How QC Verifies This Stack
The four-layer architecture only behaves the way the diagram says if every layer holds its tolerance. That is what our outgoing inspection actually pins down — jacket geometry, conductor lay-length, compound activation point, response-time uniformity along the spool, and a handful more. The full nine-parameter QC pass sits in its own note, but the short summary is that every shipment leaves with a per-batch report keyed to the lot number printed on the jacket. If a number on that report is missing, the cable did not pass.
Closing Thought
Once you understand the four-layer anatomy and the two trigger mechanisms, specifying a thermosensitive cable becomes a matter of matching layer choices to your application constraints — not picking a catalog part number and hoping. The walk-through above sits inside a single architecture — the metal-conductor variant — and the buyer-side comparison between that variant and the non-metal-core alternative, with five engineering axes and five deployment scenarios, is in our companion cross-section comparison of metal-core and non-metal-core architectures. The two cut-off architectures the cable then drops into — one-shot fusible vs resettable PTC — are unpacked in one-shot or resettable thermal cutoff cable: the spec decision; the OEM integration patterns that exploit this anatomy sit in thermosensitive cable as the last line of appliance safety. That is the level of conversation our engineering desk prefers.
If you would like a formulation walk-through against your specific application, message engineering — we will share a data pack and an evaluation sample (subject to sample availability and project review).
FAQ — Thermosensitive Cable Anatomy
What are the four layers inside a thermosensitive cable?
Every thermosensitive cable is built as four concentric functional layers around the cable axis: (1) two or more drawn metal conductors, typically tinned copper or nickel-copper, twisted on a calibrated lay-length; (2) a thermosensitive compound — a proprietary polymer formulation that holds dielectric strength below the rated activation point and collapses predictably above it; (3) a thin structural insulation layer that keeps cable geometry stable in service; and (4) the outer jacket, which carries mechanical, chemical, UV and waterproof duties.
How does a thermosensitive cable actually trigger an alarm?
A thermosensitive cable triggers on two independent physical events. The first is a thermal-threshold collapse: above the rated activation point, the compound's molecular network loses load-bearing structure, the two conductors close the gap, and the panel sees a clean dry-contact short. The second is flame-contact ignition: a direct flame ignites the jacket and compound, propagating a burn front along the cable at a calibrated 3–10 seconds per metre. Either event drives the alarm.

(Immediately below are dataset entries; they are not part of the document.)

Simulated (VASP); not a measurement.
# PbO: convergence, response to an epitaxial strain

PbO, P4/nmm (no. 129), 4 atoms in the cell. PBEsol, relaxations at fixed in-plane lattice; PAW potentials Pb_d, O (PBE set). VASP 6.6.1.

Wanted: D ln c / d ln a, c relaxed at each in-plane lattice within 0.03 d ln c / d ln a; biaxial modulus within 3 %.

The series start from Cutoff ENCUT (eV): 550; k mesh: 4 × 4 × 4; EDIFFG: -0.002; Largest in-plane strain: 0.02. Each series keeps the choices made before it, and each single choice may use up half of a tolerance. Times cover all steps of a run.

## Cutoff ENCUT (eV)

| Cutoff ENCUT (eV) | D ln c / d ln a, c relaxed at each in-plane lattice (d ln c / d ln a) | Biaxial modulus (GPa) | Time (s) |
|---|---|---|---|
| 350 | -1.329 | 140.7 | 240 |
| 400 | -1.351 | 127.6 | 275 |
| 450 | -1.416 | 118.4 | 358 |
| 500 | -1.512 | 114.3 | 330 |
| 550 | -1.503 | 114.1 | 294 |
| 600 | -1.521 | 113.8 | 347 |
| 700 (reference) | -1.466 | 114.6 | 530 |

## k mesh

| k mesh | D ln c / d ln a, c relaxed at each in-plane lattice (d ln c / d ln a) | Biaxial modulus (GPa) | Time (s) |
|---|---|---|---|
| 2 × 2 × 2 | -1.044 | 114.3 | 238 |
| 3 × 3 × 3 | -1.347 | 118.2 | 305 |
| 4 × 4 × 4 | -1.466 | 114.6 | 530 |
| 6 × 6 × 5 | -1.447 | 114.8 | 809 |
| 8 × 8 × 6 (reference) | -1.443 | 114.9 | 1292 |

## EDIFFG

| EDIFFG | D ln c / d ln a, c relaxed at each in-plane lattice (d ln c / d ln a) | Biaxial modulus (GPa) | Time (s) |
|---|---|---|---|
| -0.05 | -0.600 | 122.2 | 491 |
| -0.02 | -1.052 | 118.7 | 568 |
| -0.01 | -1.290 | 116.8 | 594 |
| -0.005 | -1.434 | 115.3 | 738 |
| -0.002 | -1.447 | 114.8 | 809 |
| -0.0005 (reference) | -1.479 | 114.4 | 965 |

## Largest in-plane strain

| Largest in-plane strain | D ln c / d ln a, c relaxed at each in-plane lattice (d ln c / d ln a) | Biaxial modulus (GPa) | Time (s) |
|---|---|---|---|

What is the difference between metal-conductor and non-metal-core thermosensitive cable?
The metal-conductor architecture (the workhorse) places two parallel or twisted metal conductors separated by the thermosensitive compound; on activation, the compound collapses and the conductors short — this is the default for LHD loops, appliance over-temperature cut-off circuits, and any panel expecting a short-on-activation signal. The non-metal core has no metal conductor along the central axis and relies on combustion-propagation behaviour of the compound itself with an external monitoring circuit. It is specialised — used only where metal conductors would introduce electromagnetic or galvanic problems in the detection zone.
Can the response time of a thermosensitive cable be tuned?
Yes. Response time is engineered primarily through jacket wall thickness and compound formulation. A thicker jacket slows the heat path to the compound and lengthens response; a thinner one accelerates it. Conductor geometry, compound filler ratio and lay-length are secondary levers. Two cables with the same activation temperature can alarm 20 seconds apart depending on these choices — which is why specification has to match the application's thermal-rejection requirements rather than copy a generic datasheet.